While Ms Brown and her son escaped with their lives, little Indie Rose died instantly.
“I will bear mother’s guilt until I meet her again,” Ms Brown said when speaking at an event for World Remembrance Day for Road Traffic Victims hosted by Road Trauma Support Team of South Australia on Sunday.
The Mitsubishi 4WD ute Ms Brown was driving lost traction and veered off an unsealed section of North Coast Rd after a sweeping right-hand bend and hit a tree.
“I wasn’t doing anything wrong,” the mother said of the 2015 crash.
“You don’t have to be doing something wrong on our roads for the most tragic of circumstances to occur.
“I wasn’t speeding, there was no mobile phones, no alcohol, no drugs, nothing, not being inattentive but my environment and my circumstances played a hand.
“My guilt is that of my own motherhood, that I couldn’t protect my daughter not that I was doing something wrong.”
For Ms Brown, who said the police were phenomenal, nothing the police could say was harsher than her own thoughts.
“It doesn't get worse than a mother’s guilt,” she said.
Since the crash that claimed her only daughter Ms Brown has been an advocate for road safety, volunteering with the Road Trauma Support Team of South Australia.
“Support has been my everything,” she told the crowd.

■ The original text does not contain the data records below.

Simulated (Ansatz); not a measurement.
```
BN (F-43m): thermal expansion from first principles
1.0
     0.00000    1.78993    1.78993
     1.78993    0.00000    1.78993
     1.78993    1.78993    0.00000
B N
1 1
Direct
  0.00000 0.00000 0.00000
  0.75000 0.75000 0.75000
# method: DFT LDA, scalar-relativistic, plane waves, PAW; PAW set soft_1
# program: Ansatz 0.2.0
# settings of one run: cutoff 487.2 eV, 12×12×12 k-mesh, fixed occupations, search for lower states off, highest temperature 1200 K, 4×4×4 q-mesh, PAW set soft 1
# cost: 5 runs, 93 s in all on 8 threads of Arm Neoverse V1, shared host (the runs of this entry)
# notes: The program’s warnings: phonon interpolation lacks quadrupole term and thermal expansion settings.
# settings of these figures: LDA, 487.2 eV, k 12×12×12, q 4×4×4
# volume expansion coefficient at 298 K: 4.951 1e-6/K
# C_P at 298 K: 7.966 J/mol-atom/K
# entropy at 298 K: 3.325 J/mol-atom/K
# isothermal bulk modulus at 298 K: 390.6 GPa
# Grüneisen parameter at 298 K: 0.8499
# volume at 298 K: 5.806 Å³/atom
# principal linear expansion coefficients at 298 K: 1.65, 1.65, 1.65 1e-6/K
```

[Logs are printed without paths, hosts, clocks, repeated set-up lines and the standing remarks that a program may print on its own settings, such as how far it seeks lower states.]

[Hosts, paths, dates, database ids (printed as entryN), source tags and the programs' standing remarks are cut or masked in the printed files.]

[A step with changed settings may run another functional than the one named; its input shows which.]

“I’ve spoken to a couple of parents and I think it’s really evident … you lose a sense of your old self, the old Kat is not here today.
“You have to rebuild yourself because you’re a shell and you rebuild yourself to be people who can coexist in a society without your loved one.
“I’m still learning who the new Kat is and that’s okay.”
She encouraged those who have experienced road trauma to reach out to the support team saying it will “make the world of difference”.